The Killers (1946)
Ernest Hemingway’s 1927 short story gets the noir runaround in the 1946 adaptation (the first of many!) of The Killers directed by German expat Robert Siodmak, whose penchant for chiaroscuro and deep well of misanthropy lend themselves perfectly to this jet-black crime caper. Starring square-cut specimen Burt Lancaster, in his film debut, as the target of a small town murder plot, this taut potboiler teems with diner grease, cigarette smoke, and gasoline fumes—exactly the kind of heady bouquet that will leave you dizzily on edge until the credits roll. Released within a year of D-Day, Siodmak’s post-War angst fest is an early entry into a nail-biting canon that placed average Joes like Lancaster’s “Swede—and his creeping feelings of obsolescence and status anxiety – at the forefront of a new and frightening genre.

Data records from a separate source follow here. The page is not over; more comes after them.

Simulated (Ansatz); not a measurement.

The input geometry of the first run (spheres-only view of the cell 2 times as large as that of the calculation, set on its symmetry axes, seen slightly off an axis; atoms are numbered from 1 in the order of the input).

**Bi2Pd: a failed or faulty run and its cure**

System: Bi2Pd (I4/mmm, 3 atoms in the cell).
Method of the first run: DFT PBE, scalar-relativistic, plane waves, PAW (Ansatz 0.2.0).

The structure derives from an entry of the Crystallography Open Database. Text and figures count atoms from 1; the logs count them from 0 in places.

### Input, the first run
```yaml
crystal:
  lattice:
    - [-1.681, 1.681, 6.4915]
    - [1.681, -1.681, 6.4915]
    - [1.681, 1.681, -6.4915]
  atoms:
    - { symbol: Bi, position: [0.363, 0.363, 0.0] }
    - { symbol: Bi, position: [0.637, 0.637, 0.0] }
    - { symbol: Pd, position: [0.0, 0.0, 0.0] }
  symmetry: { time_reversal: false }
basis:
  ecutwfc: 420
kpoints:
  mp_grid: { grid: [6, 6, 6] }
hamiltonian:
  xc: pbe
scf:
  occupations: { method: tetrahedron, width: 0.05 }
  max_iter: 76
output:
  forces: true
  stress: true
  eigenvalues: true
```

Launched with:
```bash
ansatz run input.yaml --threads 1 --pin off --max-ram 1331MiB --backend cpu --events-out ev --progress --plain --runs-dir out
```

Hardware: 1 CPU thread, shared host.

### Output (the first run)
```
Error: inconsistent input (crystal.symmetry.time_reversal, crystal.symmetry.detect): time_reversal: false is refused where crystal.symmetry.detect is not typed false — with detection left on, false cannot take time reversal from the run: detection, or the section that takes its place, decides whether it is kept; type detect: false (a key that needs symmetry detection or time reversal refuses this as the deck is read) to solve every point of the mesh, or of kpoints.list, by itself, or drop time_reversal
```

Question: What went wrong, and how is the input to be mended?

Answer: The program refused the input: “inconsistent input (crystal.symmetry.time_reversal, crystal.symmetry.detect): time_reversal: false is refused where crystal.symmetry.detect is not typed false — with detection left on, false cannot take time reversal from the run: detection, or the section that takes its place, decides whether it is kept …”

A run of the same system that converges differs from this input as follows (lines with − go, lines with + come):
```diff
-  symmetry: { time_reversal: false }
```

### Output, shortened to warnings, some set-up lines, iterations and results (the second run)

Swede’s journey to the business end of a .38 reveals a gritty origin story that imbues timeless gangster skullduggery with a hard luck boxing story and—what else?—a backstreet love triangle between the square-jawed fallen prizefighter and an especially appetizing Eva Gardner. The superficial stakes are comically low, but as with any noir worth its rolling tobacco, it’s the simmering motive behind this $25,000 hit job that makes this prize worth killing for. And kudos to hitmen Max and Al, played with thick-lipped humorlessness by veteran character actors William Conrad and Charles McGraw, for proving that anyone can bump off a station attendant and make off with the bag, but it takes a real piece of work to revel in the execution.